San Francisco Restaurant Ordered To Fork Over $525,000 In Back Pay To Employees
The City Attorney’s office alleged that the restaurant owners took advantage of immigrant workers who were unaware of basic labor laws and minimum wage standards. San Francisco has the highest minimum wage in the entire country at $10.55/hour, though it was slightly lower ($9.92/hour) when the case was filed against the eatery.
“I did everything; whatever the boss asked me to do,” one employee told the San Francisco Chronicle. “They only gave me three hours on my paycheck, but I worked 9 (a.m.) to 9 (p.m.) – 11 hours because I got an hour for lunch.”
The woman, who will receive about $89,000 for her five years of underpaid work, wanted to remain anonymous for the story because she feared being unable to get a job at another restaurant.
A second former worker says she not only toiled at the restaurant during the day, but was the owners’ housecleaner in the evening.
The restaurant has apparently already turned over the $525,000 to the city.

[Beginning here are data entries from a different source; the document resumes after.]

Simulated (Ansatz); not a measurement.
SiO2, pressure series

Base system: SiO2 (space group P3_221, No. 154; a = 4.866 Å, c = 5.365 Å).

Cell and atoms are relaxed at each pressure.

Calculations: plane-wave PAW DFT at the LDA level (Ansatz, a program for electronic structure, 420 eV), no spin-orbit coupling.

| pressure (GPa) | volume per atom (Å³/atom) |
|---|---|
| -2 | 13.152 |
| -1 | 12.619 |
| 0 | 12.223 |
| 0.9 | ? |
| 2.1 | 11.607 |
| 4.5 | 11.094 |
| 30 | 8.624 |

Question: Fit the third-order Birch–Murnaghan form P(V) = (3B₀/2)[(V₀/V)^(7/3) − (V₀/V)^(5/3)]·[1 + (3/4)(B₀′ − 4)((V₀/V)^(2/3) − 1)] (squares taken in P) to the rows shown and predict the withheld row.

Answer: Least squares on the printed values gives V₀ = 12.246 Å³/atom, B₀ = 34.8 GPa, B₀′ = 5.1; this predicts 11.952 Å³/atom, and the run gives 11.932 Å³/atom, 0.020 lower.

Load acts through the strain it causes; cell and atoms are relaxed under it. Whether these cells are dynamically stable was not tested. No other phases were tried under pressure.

These sorts of crackdowns aren’t just in the interest of human rights and observing the law. The city and state were both cheated out of tax revenue by the restaurant. The Chronicle reports that, between the lost taxes and the money that properly paid employees would have injected back into the economy, these sort of schemes result in $7 billion/year lost to the state of California.
Since 2004, San Francisco has collected more than $7.4 million in back pay and interest for workers and $526,000 in penalties.